Team Building coaching opportunities can arise from one on one coaching in both business and personal coaching.
A small business, community or corporate client who has benefited from working with you one on one may ask you to help make the teams of their various departments operate more cohesively.
Or a family member you have been helping with life coaching issues may decide that they would like you to work with the rest of the family as a team. The desired outcome here may be to have better relationships and communication.
Team coaching is not without its challenges for the members of the team (and the coach) as they go through the process of turning a group of maybe disconnected and competitive individuals finding it hard to relate and work together, into a harmonious and productive unit.
I love Dr Bruce Tuckman’s 1965 model of the progression of building an effective team – Forming, Storming, Norming and Performing. It's well worth reading how this model works on Wikipedia.
Team Building Games
Coaching teams can also be very active and involve fun team building games and exercises. How people play games is often a reflection of how they will operate within a team and there is a lot to be learned from this.
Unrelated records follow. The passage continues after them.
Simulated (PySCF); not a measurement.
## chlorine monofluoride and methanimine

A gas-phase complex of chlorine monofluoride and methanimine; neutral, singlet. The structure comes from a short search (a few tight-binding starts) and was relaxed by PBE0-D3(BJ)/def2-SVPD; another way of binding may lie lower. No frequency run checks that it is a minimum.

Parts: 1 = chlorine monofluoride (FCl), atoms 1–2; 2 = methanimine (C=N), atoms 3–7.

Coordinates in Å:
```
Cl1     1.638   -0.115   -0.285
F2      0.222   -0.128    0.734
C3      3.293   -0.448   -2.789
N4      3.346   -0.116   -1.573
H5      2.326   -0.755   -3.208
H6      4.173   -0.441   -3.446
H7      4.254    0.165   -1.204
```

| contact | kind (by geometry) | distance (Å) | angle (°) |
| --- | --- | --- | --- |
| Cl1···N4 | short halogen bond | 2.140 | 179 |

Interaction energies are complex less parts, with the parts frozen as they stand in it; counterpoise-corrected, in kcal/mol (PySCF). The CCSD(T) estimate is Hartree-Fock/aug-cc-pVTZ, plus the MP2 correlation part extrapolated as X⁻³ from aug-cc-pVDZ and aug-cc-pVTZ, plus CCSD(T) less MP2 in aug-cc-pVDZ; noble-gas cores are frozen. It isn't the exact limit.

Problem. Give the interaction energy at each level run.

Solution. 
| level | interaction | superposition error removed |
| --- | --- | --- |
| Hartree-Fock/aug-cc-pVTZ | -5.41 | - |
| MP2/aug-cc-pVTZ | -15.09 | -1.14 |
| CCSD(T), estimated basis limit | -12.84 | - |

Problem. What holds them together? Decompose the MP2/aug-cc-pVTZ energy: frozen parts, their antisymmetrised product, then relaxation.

It can alert individuals and the coach to behaviours in stress situations and can also reveal valuable problem solving strategies.
Members of the the team may need to be individually coached on the interpretation of the result any profile they take, such as DISC or Myers Brigg so they understand how it affects them.
Or it may be recommended that a particular team member could benefit from some individual coaching rather than in the group situation.
You might consider a certain amount of personal coaching to a team member may be provided and allowed for as part of the coaching package you are offering, or quoted and charged for separately.
Getting to know something about each of the members of the team you have been asked to coach, I believe, is essential and will stop you making initial judgements about where they best fit in the team that could be wrong.
One way to do this is to include in your team coaching package or proposal a personality profile component.
This is not about judging or making any member of the team wrong. Rather it is to have them understand and appreciate how they and the other members of the team best behave and operate so they can work together more harmoniously and take advantages of their differences.
There are literally hundreds of such profiles to choose from - DISC, Myers Briggs, Kolbe etc., and you may already have a favourite. If not, hunt around to find one out that is easy to interpret and understand and gives useful results. Becoming a certified affiliate of a profiling system can be an extra income stream for the team building coach.
The profile results will enable you to help businesses and other organisations create teams with the right people in the right roles for optimum effectiveness. I think it's important to get every member of the team to take the profile, including the team leader!
In personal coaching, a carefully chosen profile can also help members of a family understand each other better and be less judgemental of themselves and each other.
So often in a company team situation, management decides on the goal and the team is expected to fall into line to achieve it. And so often this doesn't work out well. This because it can be an "imposed" goal rather than one each member of the team relates to as their own..
Even if just one member of the team is not committed to the imposed goal and can't see any personal benefit, it can sabotage the success of the goal.
The best team building tip I know make these imposed team goals work is to coach each member of the team through the process of "owning" the goal. That is, they to identify and acknowledge what their personal benefit will be in achieving.
It's recognising and acknowledging this benefit that will be their motivation to work with the team on the goal with enthusiasm rather than possibly apathy, boredom and resignation.
You’ll find lots more information on setting and facilitating team and group goals in my book Be Your Own Goals Coach. You'll find it is a great goal setting template for coaches working with any individual or team.
I hope this information about life coaching and team building has been of value to use when working with teams yourself or clients who may want guidance in creating their own best team.
Some life coaching schools offer add-on courses that specifically focus on working with teams. I would recommend you invest in one of these before you attempt working with a team or even so you can pass the skills needed on to an executive coaching client.